Charset considerations

Next: FAQ, Previous: The XSLT stylesheets, Up: Top

5 Charset considerations

XML uses Unicode as its character set, and so most XML tools use the UTF-8 encoding to cover all the possible characters. On the other hand, the non-XML world makes use of some other charsets¹, and in fact neither man nor Texinfo support UTF-8 very well. So db2x_manxml and db2x_texixml have to transcode their output.

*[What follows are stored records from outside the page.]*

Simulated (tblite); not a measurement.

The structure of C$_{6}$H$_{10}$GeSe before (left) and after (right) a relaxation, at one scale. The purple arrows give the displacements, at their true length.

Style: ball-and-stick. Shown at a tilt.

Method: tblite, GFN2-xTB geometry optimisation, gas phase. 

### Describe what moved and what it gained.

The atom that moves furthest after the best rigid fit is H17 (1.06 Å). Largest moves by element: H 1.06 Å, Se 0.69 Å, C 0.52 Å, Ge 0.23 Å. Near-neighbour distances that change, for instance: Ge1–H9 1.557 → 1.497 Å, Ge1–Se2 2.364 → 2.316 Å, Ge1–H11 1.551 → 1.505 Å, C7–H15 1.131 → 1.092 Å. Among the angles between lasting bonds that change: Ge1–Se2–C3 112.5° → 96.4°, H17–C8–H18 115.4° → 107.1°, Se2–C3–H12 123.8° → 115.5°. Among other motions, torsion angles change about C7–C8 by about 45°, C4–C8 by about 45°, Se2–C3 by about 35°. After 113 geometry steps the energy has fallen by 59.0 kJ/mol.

`Transcoding' can be separated into three components:

UTF-8 is converted to another `native' charset, such as ISO-8879-1. Many tools exist for this purpose.
docbook2X uses iconv(1) here.
Certain Unicode characters, such as dashes and directional quotes, are escaped with special Texinfo- or roff- specific markup.
This part can be problematic, because there is no official mapping from Unicode to these markup-level escapes. Even if a certain character has a markup-level escape, that does not necessarily mean it should be escaped! Texinfo and roff implementations often do not have much native charset support and would use ASCII approximations for the escaped character even if that character exists in the native charset. And if the document is primarily in a non-English language, it becomes cumbersome to escape all the non-ASCII characters. (For example: é in French texts)
utf8trans, a program included in docbook2X, converts some of these characters to markup-level escapes. `Character maps' for both roff and Texinfo are included in docbook2X under charmaps/. db2x_manxml and db2x_texixml will apply these character mappings automatically.
Other Unicode characters are approximated using character sequences in the native charset. This part is clearly domain-specific: it depends on how the characters to be approximated are used in the document, the language, user preference, etc.
You can make custom character maps for utf8trans to do this, if your approximations are on a character-by-character basis and not context-dependent.

Footnotes

[1] `charset' is used very loosely here to mean any set of byte sequences used to represent characters. Other specifications typically do not make such fine distinctions between encoding and character set as the Unicode and XML standards do. Non-Unicode charsets are specifically referred to here.